According to the EPA, exposure to diesel pollution from transportation contributes to 3,700 heart attacks, 8,800 deaths and $100 billion health costs each year. Diesel exhaust is a known carcinogen and can even impact students’ academic performance, research has found. Tailpipe exhaust often dirties the air inside buses, and idling buses – especially during loading and unloading – can pollute the air inside schools.

So far, the Clean School Bus Program has awarded about $8.8 million to some 376 school districts, including 11 in Texas. The application window for another round of funding to be awarded next year is open.

Martinsville, which operates four buses across the whole district, replaced its entire fleet of old diesel buses, whereas other districts only replaced part of their fleets or have not received all of their new buses yet. The Texas Electric School Bus Project, a nonprofit organization that advocates for electric school buses, estimates that somewhere between 13 and 20 electric school buses are on the road in Texas and approximately 170 additional buses have been ordered.

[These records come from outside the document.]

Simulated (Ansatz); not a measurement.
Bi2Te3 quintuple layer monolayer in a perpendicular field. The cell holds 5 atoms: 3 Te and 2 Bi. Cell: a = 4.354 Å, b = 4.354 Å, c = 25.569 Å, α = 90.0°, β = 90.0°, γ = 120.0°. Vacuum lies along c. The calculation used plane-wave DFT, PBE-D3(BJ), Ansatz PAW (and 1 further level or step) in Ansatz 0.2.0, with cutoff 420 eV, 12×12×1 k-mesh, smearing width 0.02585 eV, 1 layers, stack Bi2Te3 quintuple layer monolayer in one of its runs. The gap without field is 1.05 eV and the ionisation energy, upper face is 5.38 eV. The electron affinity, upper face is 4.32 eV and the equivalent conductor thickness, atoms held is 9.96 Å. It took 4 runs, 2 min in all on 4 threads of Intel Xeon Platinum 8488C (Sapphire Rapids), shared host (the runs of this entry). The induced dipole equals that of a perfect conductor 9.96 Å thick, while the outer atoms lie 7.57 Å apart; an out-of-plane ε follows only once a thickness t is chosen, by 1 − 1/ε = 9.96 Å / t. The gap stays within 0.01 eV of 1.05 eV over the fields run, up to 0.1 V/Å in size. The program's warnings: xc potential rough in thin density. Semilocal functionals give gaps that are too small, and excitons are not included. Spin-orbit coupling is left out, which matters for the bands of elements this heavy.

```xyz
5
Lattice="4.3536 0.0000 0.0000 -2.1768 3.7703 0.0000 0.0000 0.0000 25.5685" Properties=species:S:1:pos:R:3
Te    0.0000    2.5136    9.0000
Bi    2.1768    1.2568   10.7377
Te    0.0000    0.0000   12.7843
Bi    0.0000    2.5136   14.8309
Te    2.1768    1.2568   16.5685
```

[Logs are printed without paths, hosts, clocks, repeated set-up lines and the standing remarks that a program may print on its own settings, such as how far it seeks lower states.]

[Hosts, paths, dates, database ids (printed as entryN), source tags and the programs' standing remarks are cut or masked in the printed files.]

Yamilet Garcia, an eighth grader in Martinsville ISD, rides the bus to and from school every day. She said she’s enjoyed the quieter and cleaner ride on the electric buses.

“When we were waiting to get on the bus, it used to smell weird with the old buses,” Garcia said. “With these buses, it’s been a lot quieter and a lot nicer.”

Kimbrough learned about the federal grant program while shopping for a new school bus last year. He faced some skepticism from residents who questioned whether the grant would fully fund the district, but he managed to get the administration on board by mapping out the possible cost savings of switching to electric buses. Kimbrough calculated that the electricity costs of running the buses would be about 70% less than the diesel fuel costs. He anticipates added savings in maintenance costs.

“What I can save in diesel and maintenance, I can almost hire a teacher, or an instructional aid, or give some other benefit to my teachers,” Kimbraugh said. “The cost savings are going to let me better support my kids.”

The up-front costs of electric buses can be cost prohibitive for many districts. A single electric bus costs $400,000, about three to four times more than a diesel bus. The EPA grant fully funded Martinsville ISD’s four new buses along with the charging infrastructure. An electric bus can travel about 100 miles before it needs to be recharged. Kimbrough said his buses run about 60 miles a day, so he is able to just charge them overnight. The district will continue to use diesel buses for longer field trips and sporting events.

Texas, which has the largest school bus fleet in the country with about 50,000 school buses, also has its own program to reduce exposure to diesel exhaust. The Texas Clean School Bus Program was established by lawmakers in 2005. The program is run by the Texas Commission on Environmental Quality and offers grants to retrofit older diesel buses with equipment that reduces emissions, or to replace pre-2007 model buses with new buses of any fuel type, including electric buses. TCEQ has so far awarded more than $76 million in grants to replace or retrofit more than 8,000 buses in Texas, an agency spokesperson said.

The state also has about $87 million available for electric vehicles through the Volkswagen Environmental Mitigation Program. That funding stems from a legal settlement between the Department of Justice and Volkswagen, who had allegedly violated the Clean Air Act by cheating on federal emissions tests.

Public health and climate advocates are hopeful that more Texas school districts will adopt electric buses. But they say it will likely be a slow process.

“It’s not something that is on a lot of people’s radars,” said Jessica Keithan, who founded the Texas Electric School Bus Project. “The yellow school bus is a symbol of child innocence and the American Dream. It’s hard to imagine it having such a dark side.”

During the regular legislative session this year, state Sen. José Menéndez, D-San Antonio, carried a bill to support school districts in acquiring electric buses and solar panels. The bill stalled in committee, which Menéndez attributed to the partisan politics around renewable energy.

“There seems to be a widespread belief that renewable energy somehow played a large role in the failure of our grid,” Menéndez said. “The reality is that natural gas failed at a higher rate than renewables.”

Menéndez suggested that when the electric school buses are not running, they could be plugged into the grid to provide an alternative source of renewable power. And he said they’d ultimately bring about huge cost savings for school districts like Northside ISD, a San Antonio district that, Menendez said, spends $3.9 million per year on school bus gas costs alone.

Menéndez said he would attempt to bring a bill again to support electric school buses.